California Water Fix: Large infrastructure changes ignore the fundamental problems

California has a water problem and it is not limited to the drought. Recent trends relating to climate change have exposed a greater issue related not only to quantity of water available, but the infrastructure upon which the state relies to deliver the resource to its population. Not only is water availability a necessity for residential use, but it is crucial for the California agricultural economy (a $47 billion dollar industry). Because of the widespread importance of California agriculture, how the state choses to address this issue necessarily affects the entire United States.
As climate change takes hold, patterns of more extreme weather become more frequent. This means that there will be periods of intense drought followed by heavy rain events. California experienced this exact trend in 2015 and 2016. A period in which drought was so intense that Governor Jerry Brown issued mandatory restrictions on water use for both residential and commercial users. The drought was then followed by one of the wettest years on record, highlighted by the partial failure of the Oroville Dam north of Sacramento due to lack of capacity to store water.
California realizes these problems exist and are making strides to correct the infrastructure issues through a comprehensive project known as California Water Fix, which employs new technologies to more effectively deliver and manage water supplies in times of both drought and excess quantities and provides environmental benefits through habitat restoration in the Sacramento River Delta. Unfortunately, California’s water rights legal regime perpetuates the issues of water management through a static body of law, which promotes waste.

By proposing such a massive infrastructural undertaking without addressing the more fundamental problem of water rights’ “use it of lose it” provisions, the state is putting the cart before the horse.

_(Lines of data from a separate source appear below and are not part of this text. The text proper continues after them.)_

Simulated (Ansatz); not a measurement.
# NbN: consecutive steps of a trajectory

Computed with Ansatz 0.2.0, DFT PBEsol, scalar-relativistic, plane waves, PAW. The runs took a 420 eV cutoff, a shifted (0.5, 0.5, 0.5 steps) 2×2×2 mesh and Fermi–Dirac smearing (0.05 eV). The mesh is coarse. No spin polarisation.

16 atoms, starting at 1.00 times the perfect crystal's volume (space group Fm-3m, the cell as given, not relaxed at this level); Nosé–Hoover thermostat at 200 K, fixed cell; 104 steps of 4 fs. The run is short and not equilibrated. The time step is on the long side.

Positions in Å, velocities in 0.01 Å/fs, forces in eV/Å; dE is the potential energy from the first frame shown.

It is clear, that California’s water infrastructure is not up to par, as the state relies upon aqueducts that are more than 50 years old. Fundamentally, the project is a series of tunnels built underneath the Delta, which connect to Central Valley Project and State Water Project (the two major water delivery systems which funnel water from Northern to Southern California). The project is more efficient from an engineering standpoint, and connects water supplies more directly to the greater system. The tunnels also eliminate the need for many of the pumping stations that are currently in use along the existing system, because the tunnels rely on gravity for delivery. The project also creates greater access to water supplies that are currently restricted based upon environmental concerns (mostly Endangered Species Act implications) through 30,000 acres of habitat restoration in the delta region. It is clear that improvements along these lines must be made in order to address the increasingly variable water flows that result from climate change.
The project is not without criticism however. Counties in Southern California that would most likely face the cost burden of the project believe it is inefficient to import water from the North, when more localized solutions such as desalination or wastewater restoration plants could provide a similar service. While this is an apt criticism both options could be implemented it shouldn’t boil down to one or the other, when issues of water supply are predicted to persist. What these solutions miss however is the more fundamental issue of water rights laws that perpetuate waste within the water systems.
California’s water law doctrine functions primarily on a system of prior appropriation. Simply put a water user obtains a right to use a quantity of water by making “beneficial use” of that water. If users fail to make beneficial use of their appropriated right they may lose a portion or the entirety of the right through a process known as prescription. This implication is most important in the farming context as 80% of water used in California is used for agriculture. The prescription of rights has plagued California’s efforts to conserve water for decades, and has impeded the ability to propose creative solutions to water quantity issues that have proved effective in other western states (such as water banking). Some of the most egregious examples of this water waste include farmers flooding their fallow fields in times of greater supply in order to meet their use thresholds. Expanding beneficial use to include conservation measures, or a system of water banking using credits for users who supplied the water bank would be a first step to correcting these institutional inefficiencies.
Unless California addresses this legal deficiency, large scale projects such as California Water Fix will still be hampered by the issues of waste that pervade the water supply today.